What are your main responsibilities or activities in your current position?
I serve as an Associate Professor in Leadership and Organizational Development in the Department of Management and Faculty of Business at Université Laval (Canada). Over the past decade, I have been exploring the human dimensions of business with my international students through MBA courses in leadership, management skills, and group communications.
How does your current work relate to your graduate degree?
My UBC research provided a rich eclectic cross-disciplinary background in leadership growth, development, and consciousness-based approaches to transformation, as well as contemplative and generative practices of communication. These areas of inquiry and scholarship have solidly prepared the foundation for my current research and work as a professor.
What do you like and what do you find challenging about your current position?

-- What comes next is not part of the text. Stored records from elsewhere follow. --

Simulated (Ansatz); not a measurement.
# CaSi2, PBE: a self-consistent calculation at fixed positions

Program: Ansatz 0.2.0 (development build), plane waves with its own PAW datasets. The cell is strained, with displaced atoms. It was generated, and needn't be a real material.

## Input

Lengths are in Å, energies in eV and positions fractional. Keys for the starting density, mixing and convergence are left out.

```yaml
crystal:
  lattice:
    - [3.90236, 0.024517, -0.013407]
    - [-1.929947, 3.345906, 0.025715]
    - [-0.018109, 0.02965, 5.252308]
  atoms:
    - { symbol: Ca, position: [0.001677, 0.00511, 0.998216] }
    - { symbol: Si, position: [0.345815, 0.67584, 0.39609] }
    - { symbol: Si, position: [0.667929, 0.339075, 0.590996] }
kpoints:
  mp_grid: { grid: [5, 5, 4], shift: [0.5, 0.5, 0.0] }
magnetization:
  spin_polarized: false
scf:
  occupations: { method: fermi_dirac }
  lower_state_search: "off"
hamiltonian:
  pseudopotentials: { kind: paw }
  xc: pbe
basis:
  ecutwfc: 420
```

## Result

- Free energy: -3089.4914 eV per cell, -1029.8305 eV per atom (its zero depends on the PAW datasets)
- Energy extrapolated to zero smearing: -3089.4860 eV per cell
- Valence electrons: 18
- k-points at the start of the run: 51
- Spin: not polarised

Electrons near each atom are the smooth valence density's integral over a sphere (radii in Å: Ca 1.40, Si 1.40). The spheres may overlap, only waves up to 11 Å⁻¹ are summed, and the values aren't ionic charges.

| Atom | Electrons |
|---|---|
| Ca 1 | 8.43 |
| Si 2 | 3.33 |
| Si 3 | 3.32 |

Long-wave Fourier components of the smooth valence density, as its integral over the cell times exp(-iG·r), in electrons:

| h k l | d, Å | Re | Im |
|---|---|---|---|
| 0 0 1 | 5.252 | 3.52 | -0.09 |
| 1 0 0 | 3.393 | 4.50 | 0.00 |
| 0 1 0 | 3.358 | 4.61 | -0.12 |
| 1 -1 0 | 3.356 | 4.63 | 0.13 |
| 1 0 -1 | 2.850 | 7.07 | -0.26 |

I love setting and developing my own research agenda, pursuing areas of professional practice and scholarship that I'm most passionate about as well as designing my classrooms to serve as spaces of deep learning and transformation for my students. I find motivation in the ongoing challenges of contributing both innovative research as well as a teaching practice that makes a real difference to practitioners and inspires my students to reach the next summit of their learning and development.
Is your current career path as you originally intended?:
It came unexpectedly by following what I was most passionate about with my life first and then my work. I've been a strong advocate of living one's personal truth professionally and have been uncompromising about this since my early twenties. This deep commitment helped me steer around some of the later and current hazards of my profession (i.e. brownout, burnout, etc.)
What motivated you to pursue graduate work at UBC?
With my research, it was the interdisciplinary interests of my supervisor and his openness to supporting research that is consciousness-based and dealing with the subtle inner dimensions of human experience, what is traditionally viewed as an esoteric area of philosophical inquiry. This combined with my love for the west coast and the world-class learning environment that UBC provides made the decision clear for me.
What did you enjoy the most about your time as a graduate student at UBC?
As both a master's and doctoral student, I appreciated having the opportunity to live on campus at St. John's College, which served as ground zero for designing a lifestyle at UBC that was structured around building optimal learning and living conditions for thriving as a student. Between 2001 and 2009, UBC was an ideal home that supporting my research, offered in-depth opportunities for mentoring from faculty, building an inspiring social network with colleagues, and finding the right balance with my overall lifestyle.
How did the graduate degree at UBC help you achieve your career and/or personal development goals?:
What key things did you do, or what attitudes or approaches did you have, that contributed to your success?
In retrospect, being highly committed to following my own inner voice of wisdom in thinking, writing, communication, and teaching helped me access deeper unforeseen levels of motivation, meaning, and purpose in my life and work. As my voice grew and became more integrated into daily life, the research interests and way of approaching my studies followed from this place of deep passion and insight. Retrospectively, cultivating this deeper degree of self-awareness and self-knowledge had numerous benefits. In the arena of success, there is no question that this helped me connect with the friends, colleagues, and community that ended up playing key roles in my life and work currently.
What is your best piece of advice for current graduate students preparing for their future careers?
Follow what makes you come alive in your life and work and be uncompromising about this.